In democratic countries, on the other hand, politicians and central bankers are expected work together with the public to find an approach that both preserves privacy and prevents criminal activity. Due to existing financial regulations for KYC/AML, some speculate that CBDCs will be identity-based, but exceptions to this rule could include accounts with balance caps and transactions under certain amounts.
Economic concerns
In addition to the privacy concerns stated above, several economic risks play into the development of CBDCs. Three of these stand out in particular: the disintermediation of commercial banks, a lack of global interoperability, and the potential weakening of the U.S. dollar.

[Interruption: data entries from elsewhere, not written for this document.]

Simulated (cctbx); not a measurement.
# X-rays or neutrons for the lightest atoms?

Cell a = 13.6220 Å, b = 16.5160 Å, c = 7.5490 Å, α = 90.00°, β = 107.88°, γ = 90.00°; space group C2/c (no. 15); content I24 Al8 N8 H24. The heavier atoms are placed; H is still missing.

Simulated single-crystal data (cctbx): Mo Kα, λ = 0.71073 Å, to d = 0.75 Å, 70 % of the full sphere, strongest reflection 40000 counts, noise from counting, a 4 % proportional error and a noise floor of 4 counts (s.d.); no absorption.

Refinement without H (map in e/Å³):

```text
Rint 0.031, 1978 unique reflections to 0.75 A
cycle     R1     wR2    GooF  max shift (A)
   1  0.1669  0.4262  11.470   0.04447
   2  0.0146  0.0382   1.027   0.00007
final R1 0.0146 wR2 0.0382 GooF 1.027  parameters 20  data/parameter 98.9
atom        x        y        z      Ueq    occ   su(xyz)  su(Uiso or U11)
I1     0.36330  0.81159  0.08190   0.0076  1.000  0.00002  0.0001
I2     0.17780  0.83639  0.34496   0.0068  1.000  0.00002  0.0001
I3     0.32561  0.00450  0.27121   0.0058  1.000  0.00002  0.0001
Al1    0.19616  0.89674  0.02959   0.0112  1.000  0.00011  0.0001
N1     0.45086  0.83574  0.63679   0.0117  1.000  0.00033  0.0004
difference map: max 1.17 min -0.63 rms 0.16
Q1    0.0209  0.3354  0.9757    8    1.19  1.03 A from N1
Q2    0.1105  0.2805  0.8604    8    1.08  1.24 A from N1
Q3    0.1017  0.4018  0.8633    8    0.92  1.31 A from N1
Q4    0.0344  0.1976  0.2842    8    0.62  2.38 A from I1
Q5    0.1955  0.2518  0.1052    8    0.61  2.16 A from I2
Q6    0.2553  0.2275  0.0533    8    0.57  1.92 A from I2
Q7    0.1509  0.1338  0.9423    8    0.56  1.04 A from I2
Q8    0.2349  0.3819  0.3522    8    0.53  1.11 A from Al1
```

Firstly, if CBDCs do not incorporate commercial banks into their system designs, they risk depriving banks of their deposit base, thus destabilizing domestic banking systems. CBDC designs have countered this with mechanisms like balance caps and zero-interest deposits.
Secondly, if CBDC development is not internationally coordinated, the effectiveness of both cross-border payments and economic sanctions could be eroded. The SWIFT transaction system presently supports these functions, but without a CBDC equivalent, illicit international transactions could go unmonitored and ordinary cross-border payments could be inefficient. Fortunately, SWIFT has outlined its plan to address these issues as CBDCs develop.
Thirdly, some fear that a protracted roll-out of CBDCs could weaken domestic currencies. This looms especially large in the United States, as the U.S. dollar is the world’s reserve currency. The thinking goes as follows: If other countries can roll out CBDCs first and perform CBDC-to-CBDC exchanges sans USD, they may not need to maintain their U.S. dollar holdings.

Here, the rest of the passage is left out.